The feeling was complicated for me. And I would later learn it was for him as well.

The newfound assertion of D’Angelo as a sex symbol because of the video contributed significantly to the album’s commerical performance. At the same time, the “Untitled” video was as much of a stark departure from his chaste church upbringing as it was for me. Questlove, who served as producer for Voodoo and musical director for "The Voodoo Tour," claimed that D’Angleo, as a result his sex symbol status, “...wants to get fat. He doesn’t want his braider braiding every nook and cranny of his hair. He doesn’t wanna have to have ripples in his stomach. He doesn’t want the pressure of being 'Untitled' the video.”

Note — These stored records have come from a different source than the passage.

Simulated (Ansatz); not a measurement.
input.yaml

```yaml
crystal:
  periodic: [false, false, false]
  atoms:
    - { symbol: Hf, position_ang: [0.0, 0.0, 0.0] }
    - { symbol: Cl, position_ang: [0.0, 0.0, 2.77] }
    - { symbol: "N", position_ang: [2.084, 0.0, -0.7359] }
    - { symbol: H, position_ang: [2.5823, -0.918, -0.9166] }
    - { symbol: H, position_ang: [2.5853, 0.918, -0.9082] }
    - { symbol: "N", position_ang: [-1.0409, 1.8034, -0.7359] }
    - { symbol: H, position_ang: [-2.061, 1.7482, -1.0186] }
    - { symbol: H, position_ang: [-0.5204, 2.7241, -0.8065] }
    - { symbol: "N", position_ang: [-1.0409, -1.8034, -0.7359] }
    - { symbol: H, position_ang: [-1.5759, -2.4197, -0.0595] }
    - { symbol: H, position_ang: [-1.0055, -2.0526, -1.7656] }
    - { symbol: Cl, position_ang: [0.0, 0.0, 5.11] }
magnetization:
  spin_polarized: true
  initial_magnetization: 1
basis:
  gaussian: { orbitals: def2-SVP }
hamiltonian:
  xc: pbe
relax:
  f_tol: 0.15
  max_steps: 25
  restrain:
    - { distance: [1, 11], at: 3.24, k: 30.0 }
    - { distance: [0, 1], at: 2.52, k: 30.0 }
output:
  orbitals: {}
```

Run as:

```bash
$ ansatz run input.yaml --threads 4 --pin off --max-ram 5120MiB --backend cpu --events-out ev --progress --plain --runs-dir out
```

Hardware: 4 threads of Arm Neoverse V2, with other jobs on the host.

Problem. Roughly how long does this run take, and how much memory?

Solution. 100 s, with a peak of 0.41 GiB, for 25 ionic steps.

20 years have passed since D’Angelo gave us Voodoo. For nostalgia's sake, I listened to the album the other day as a now 34-year-old woman, reflecting on D’Angelo’s duality, as well as my own. It goes without saying that our experiences and expectations as a Black man and Black woman in the eyes of God were, and are, different. But what is true for the both of us—children of the church taught to honor and glorify God in all that we do, is that Voodoo proved to be a stark departure from the word. Within this classic body of work, he sought to reckon with sexuality, drugs, fatherhood, romance, mental health and generational curses. In Voodoo we are presented with an artist examining the origins of his beginnings, being in the world and fighting, fighting, to not be swallowed up in it. And “Untitled” for me, remains a pivotal moment in my unique, yet beautiful transition into understanding my sexual power and autonomy. “Untitled” represents the mark where I learned the power of lust—reclaiming my sexuality as something that was indeed sacred, but ratified through my own will.